The analysts noted that Amazon has significantly expanded its robotic capabilities since acquiring Kiva in 2012. Currently, over 750,000 robots assist with 75% of customer orders. They pointed out that Amazon launched its first 12th-generation automated fulfillment center in late 2024 and introduced eight new robots in May, primarily aimed at enhancing delivery station efficiencies. This automation drive has contributed to Amazon’s impressive revenue growth of 10.08% over the last twelve months, with total revenue reaching $650.31 billion.

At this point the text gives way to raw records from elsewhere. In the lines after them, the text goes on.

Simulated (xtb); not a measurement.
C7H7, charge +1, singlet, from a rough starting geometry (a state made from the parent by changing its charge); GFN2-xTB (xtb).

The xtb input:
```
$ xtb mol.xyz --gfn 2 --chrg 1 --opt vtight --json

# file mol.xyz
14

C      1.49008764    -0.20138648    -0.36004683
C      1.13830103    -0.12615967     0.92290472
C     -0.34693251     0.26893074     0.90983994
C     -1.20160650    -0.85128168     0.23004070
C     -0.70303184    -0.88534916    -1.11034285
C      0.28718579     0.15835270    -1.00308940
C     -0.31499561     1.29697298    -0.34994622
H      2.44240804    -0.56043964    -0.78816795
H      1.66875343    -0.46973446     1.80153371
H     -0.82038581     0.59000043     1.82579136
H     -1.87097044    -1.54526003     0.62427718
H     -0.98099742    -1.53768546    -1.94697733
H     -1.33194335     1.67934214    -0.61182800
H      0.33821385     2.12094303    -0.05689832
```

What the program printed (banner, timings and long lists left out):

According to the analysts, these developments are expected to help Amazon reduce its reliance on labor, improve order accuracy, and boost warehouse efficiency, leading to substantial cost savings. They observed that Amazon’s retail operating profit margin for 2024 stands at 5.4%, showing considerable progress since 2022. The analysts foresee long-term potential retail margins reaching 11%, driven by improvements in advertising, third-party services, and subscriptions.
The analysts also believe that the integration of robots and drones will enhance Amazon’s shipping speed advantages, potentially adding two percentage points to the company’s long-term retail margins. This development is seen as a step towards improving the profitability of Amazon’s first-party operations in a competitive AI-driven market.
In other recent news, Amazon.com Inc (NASDAQ:AMZN). is planning a significant global expansion of its data centers, with new facilities under construction in Chile, New Zealand, Saudi Arabia, and Taiwan. This initiative is part of Amazon Web Services’ effort to increase access to cutting-edge artificial intelligence chips from Nvidia (NASDAQ:NVDA). Additionally, Amazon has struck a licensing deal with The New York Times (NYSE:NYT) to incorporate its editorial content into Amazon’s AI platforms, marking a new venture in AI technology for the media company. Meanwhile, Citizens JMP has maintained its Market Outperform rating for Amazon, with a price target of $250, highlighting the company’s competitive strategies in digital advertising. This comes as Amazon offers discounts on its demand-side platform to attract marketers, intensifying competition with Google (NASDAQ:GOOGL) in the connected TV advertising space. In the broader tech sector, Tesla (NASDAQ:TSLA) and other "Magnificent Seven" stocks, including Amazon, experienced a dip in premarket trading amid uncertainties related to U.S. tariff policies and global trade tensions. Despite these challenges, Amazon continues to focus on expanding its AI capabilities and digital advertising market share.